In the grand scheme of con-artistry these two collegiate brats score relatively low on the scam scale (the scam scale of course ranging from Uri Geller to Frank Abagnale Jr.), but reading the details in this Rolling Stone article of their underhanded and excessive, albeit short lived lifestyle, makes for a cringe-worthy and fascinating look into the world of two over-privileged children who thought that they had the world wrapped around their fingers. As reported in the article, the couples spending spree exceeded well beyond $100,000, money which the duo acquired through stealing the identities of friends and neighbors. So far 5 separate victims have been named in the case.
What did all that money go towards? Mostly travel expenses, fancy hotels, and expensive clothing and jewelry. Material things.
What’s striking about these two grifters is how determined they were to flaunt their ill-gotten gains. They acted two kids on a joy ride utterly delighted by their own cleverness — as exemplified in an e-vite Jocelyn sent to friends not long before their arrests, announcing a surprise 25th birthday party for her boyfriend Ed at an upscale tapas bar. “My treat”, of course!

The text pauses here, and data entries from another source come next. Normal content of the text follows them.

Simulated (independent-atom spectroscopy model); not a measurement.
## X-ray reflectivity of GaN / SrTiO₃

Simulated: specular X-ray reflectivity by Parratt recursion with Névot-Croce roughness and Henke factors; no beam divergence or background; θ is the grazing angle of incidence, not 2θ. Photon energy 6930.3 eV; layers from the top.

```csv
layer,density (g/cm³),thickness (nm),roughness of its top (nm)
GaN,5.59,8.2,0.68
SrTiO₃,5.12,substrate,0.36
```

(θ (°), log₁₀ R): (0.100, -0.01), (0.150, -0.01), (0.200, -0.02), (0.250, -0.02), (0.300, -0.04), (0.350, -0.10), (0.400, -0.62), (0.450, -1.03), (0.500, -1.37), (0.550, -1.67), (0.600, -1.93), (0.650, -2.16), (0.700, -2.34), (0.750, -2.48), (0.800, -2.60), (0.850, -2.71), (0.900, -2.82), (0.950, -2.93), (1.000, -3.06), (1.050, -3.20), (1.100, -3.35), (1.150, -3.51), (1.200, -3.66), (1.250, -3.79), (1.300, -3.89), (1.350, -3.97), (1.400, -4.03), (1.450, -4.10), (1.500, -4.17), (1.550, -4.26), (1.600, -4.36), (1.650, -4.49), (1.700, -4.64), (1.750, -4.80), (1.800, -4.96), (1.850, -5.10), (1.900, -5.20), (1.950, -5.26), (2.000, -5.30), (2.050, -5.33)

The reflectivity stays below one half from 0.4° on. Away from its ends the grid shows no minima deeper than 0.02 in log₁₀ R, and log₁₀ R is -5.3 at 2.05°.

Steeped in narcissism and privilege, fueled by entitlement and set in an age of consumer culture gone wild, their story is truly an outlaw romance for the 21st century. The Philadelphia Daily News immediately dubbed the photogenic couple Bonnie and Clyde. It’s a name some people take exception to. The title of Bonnie and Clyde fit mostly because those nicknames are a cliche at this point, but also due to the criminals ages.
“They’re young and good-looking”, scoffs Detective Terry Sweeney of the Philadelphia police. “These two were complete idiots. If this was two fat fucks from South Philly, it would have been Turner and Hooch”.